Bergquist, Charles 1942-
BERGQUIST, Charles 1942-
PERSONAL:
Born March 14, 1942, in Jackson, MI. Education: Attended University of Chicago, 1960-62; University of Washington, B.A., 1967; Stanford University, M.A., 1968, Ph.D., 1974.
ADDRESSES:
Office—Department of History, University of Washington, Box 353560, Seattle, WA 98195.
CAREER:
Duke University, Durham, NC, assistant professor, 1972-77, associate professor, 1978-85, professor of history, 1985-88; University of Washington, Seattle, professor of history, 1989—, Harry Bridges Professor of Labor Studies, 1994-96, coordinator of Latin-American studies, 1989-92, director of Center for Labor Studies, 1994-96. Fulbright Lecturer in Colombia, 1988-89, and 1997.
AWARDS, HONORS:
Distinguished Undergraduate Teaching Award, Duke University, 1976; Robertson Prize, Hispanic American Historical Review, 1976; Social Science Research Council fellow, 1977-78; National Humanities Center fellow, 1980; Woodrow Wilson Center fellow, 1981; Bolton Prize honorable mention, 1986; named honorary professor, National University of Colombia, 1997.
WRITINGS:
Coffee and Conflict in Colombia, 1886-1910, Duke University Press (Durham, NC), 1978, 2nd edition, 1986.
(Editor) Alternative Approaches to the Problem of Development: A Selected, Annotated Bibliography, Carolina Academic Press (Durham, NC), 1979.
(Editor) Labor in the Capitalist World-Economy, Sage Publications (Beverly Hills, CA), 1984.
Labor in Latin America: Comparative Essays on Chile, Argentina, Venezuela, and Colombia, Stanford University Press (Stanford, CA), 1986.
(Editor with Ricardo Penaranda and Gonzalo Sanchez) Violence in Colombia: The Contemporary Crisis in Historical Perspective, Scholarly Resources (Wilmington, DE), 1992.
Labor and the Course of American Democracy: U.S. History in Latin-American Perspective, Verso (London, England), 1996.
(Editor with Ricardo Penaranda and Gonzalo Sanchez) Violence in Colombia, 1990-2000: Waging War and Negotiating Peace, Scholarly Resources (Wilmington, DE), 2001.

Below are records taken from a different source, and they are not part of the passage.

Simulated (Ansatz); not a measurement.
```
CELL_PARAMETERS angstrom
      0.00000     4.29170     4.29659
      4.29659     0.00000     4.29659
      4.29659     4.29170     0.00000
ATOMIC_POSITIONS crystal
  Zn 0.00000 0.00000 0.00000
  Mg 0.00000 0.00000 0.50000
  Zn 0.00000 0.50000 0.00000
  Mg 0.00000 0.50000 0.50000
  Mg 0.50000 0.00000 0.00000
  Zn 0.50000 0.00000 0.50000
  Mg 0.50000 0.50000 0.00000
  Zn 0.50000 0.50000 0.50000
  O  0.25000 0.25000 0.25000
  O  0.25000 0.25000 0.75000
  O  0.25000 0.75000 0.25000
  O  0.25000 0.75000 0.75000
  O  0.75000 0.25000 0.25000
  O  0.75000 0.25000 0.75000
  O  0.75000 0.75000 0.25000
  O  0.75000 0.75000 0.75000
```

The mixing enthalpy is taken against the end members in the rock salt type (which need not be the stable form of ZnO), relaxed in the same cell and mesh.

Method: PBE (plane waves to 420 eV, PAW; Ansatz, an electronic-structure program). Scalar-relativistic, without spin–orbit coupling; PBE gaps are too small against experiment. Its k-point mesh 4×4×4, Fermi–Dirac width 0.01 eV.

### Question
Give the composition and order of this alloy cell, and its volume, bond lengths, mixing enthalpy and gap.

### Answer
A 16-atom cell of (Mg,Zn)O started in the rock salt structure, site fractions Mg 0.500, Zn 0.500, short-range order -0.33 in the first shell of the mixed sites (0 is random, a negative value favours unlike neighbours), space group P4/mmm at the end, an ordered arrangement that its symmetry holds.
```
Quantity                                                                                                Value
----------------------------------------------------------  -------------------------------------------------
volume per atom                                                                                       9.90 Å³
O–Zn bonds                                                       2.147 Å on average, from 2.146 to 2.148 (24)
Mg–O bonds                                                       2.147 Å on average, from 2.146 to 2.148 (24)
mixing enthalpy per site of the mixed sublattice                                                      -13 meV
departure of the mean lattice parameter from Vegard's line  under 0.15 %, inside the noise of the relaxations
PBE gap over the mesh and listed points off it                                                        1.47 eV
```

Contributor to books, including Handbook of Contemporary Developments in Historical Studies, Greenwood Press (Westbrook, CT), 1979; Technological Change and Workers' Movements, Sage Publications (Beverly Hills, CA), 1984; and Naciones, gentes y territorios: ensayos de historia comparada de America Latina y el Caribe, Editorial Universidad de Antioquia (Medellin, Colombia), 2000. Contributor to periodicals, including Hispanic American Historical Review, Latin American Research Review, and American Historical Review. Member of editorial board, Labour/Le Travail, Labor History, International Review of Social History, Analisis Politico, and Historia y Espacio.
SIDELIGHTS:
Charles Bergquist is a scholar of Latin-American history who has specialized in the study of Colombia. His book Coffee and Conflict in Colombia, 1886-1910 is an examination of how coffee became that country's most valuable export, allowing economic growth but also fostering conflict with other sectors of Colombia's economy. In 1899 the conflict led to the War of the Thousand Days, a civil war between political groups aligned with rival business interests. Some 100,000 citizens were killed in the struggle. "Bergquist has written a remarkable study, a fundamental contribution to the history of Colombia," Carl E. Solberg wrote of the volume in Business History Review, concluding that "there is no better history of modern Colombia available in the English language."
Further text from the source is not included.